Monday, May 1, 2023

Sweeney Todd (4*)


When Patrick mentioned he'd already seen Sweeney Todd--reduced in his mind to Patti Lupone carrying a tuba, 15 years earlier--I said he needed to see a "full" production and that Grayson probably would enjoy it, too.  Little did I realize he would ask me to join them when the Times favorably reviewed the new production starring Josh Groban and Annaleigh Ashford.

Sweeney Todd looms large in my nostalgia universe.  I took David, an aspiring set designer, to see it at the Uris Theater (now the Gershwin, Broadway's largest) for his 25th birthday. We both were blown away by the huge production, the music and Angela Lansbury's iconic performance as the Cockney shrew who made cannibalism indescribably tasty.  Barnet, my tutor in the world of Sondheim musicals, loved the show so much he named one of his cats after the title character. I took the original cast recording on cassette to Alaska in 1980, knowing my father would soon be singing "Not While I'm Around" right along with me.  I also savored Tim Burton's appropriately dark film adaptation, particularly Sacha Baron Cohen hamming it up as Adolfo Pirelli, Sweeney's entirely deserving first victim.

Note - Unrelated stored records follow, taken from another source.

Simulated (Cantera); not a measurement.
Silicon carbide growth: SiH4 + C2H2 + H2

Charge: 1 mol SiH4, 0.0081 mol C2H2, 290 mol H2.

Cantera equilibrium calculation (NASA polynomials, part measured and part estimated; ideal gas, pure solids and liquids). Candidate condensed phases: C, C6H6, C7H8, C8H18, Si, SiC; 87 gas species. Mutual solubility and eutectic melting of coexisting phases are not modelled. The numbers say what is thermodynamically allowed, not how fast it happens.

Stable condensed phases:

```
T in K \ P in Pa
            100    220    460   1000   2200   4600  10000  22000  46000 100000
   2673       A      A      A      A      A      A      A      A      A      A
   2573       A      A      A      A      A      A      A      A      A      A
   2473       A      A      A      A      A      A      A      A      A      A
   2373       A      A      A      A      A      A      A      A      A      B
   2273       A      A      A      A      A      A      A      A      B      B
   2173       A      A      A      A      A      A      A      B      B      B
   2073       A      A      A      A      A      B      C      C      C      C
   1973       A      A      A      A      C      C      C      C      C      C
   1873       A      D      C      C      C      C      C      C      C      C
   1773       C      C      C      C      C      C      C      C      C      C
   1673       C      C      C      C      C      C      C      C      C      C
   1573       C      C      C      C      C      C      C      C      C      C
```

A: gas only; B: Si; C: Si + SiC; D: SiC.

All this by way of saying my expectations were impossibly high.  But while the vocals couldn't have been better--including Jordin Fisher's thrilling baritone--and Ms. Ashford's lewdly funny stage business nearly erased the memory of Ms. Lansbury, the audience, of all things, nearly spoiled the evening.  Although they were all American Express card holders, it seemed as if many had never been inside a Broadway theater before.  And not because of their phones, my usual pet peeve.  Perhaps the 7 p.m. curtain might excuse some of the latecomers, but even more people returned to their seats long after the intermission ended.  Most egregious was a disabled woman whose struggle to step down to the lower balcony seat obscured our view of the stage for at least 10 minutes during the early part of the first act.  Call me unsympathetic, but if navigating a Broadway theater without an elevator is a problem for you, shouldn't you arrive as early as possible to minimize the disruption you may cause others?

But if you've never experienced the Demon Barber of Fleet Street, I'm sure the bloodletting and the incomparable music--particularly if you're a Bernard Hermann fan (he scored Psycho, among many other Alfred Hitchcock films)--will impress you as much as it did me 44 years ago, when audiences knew how to behave.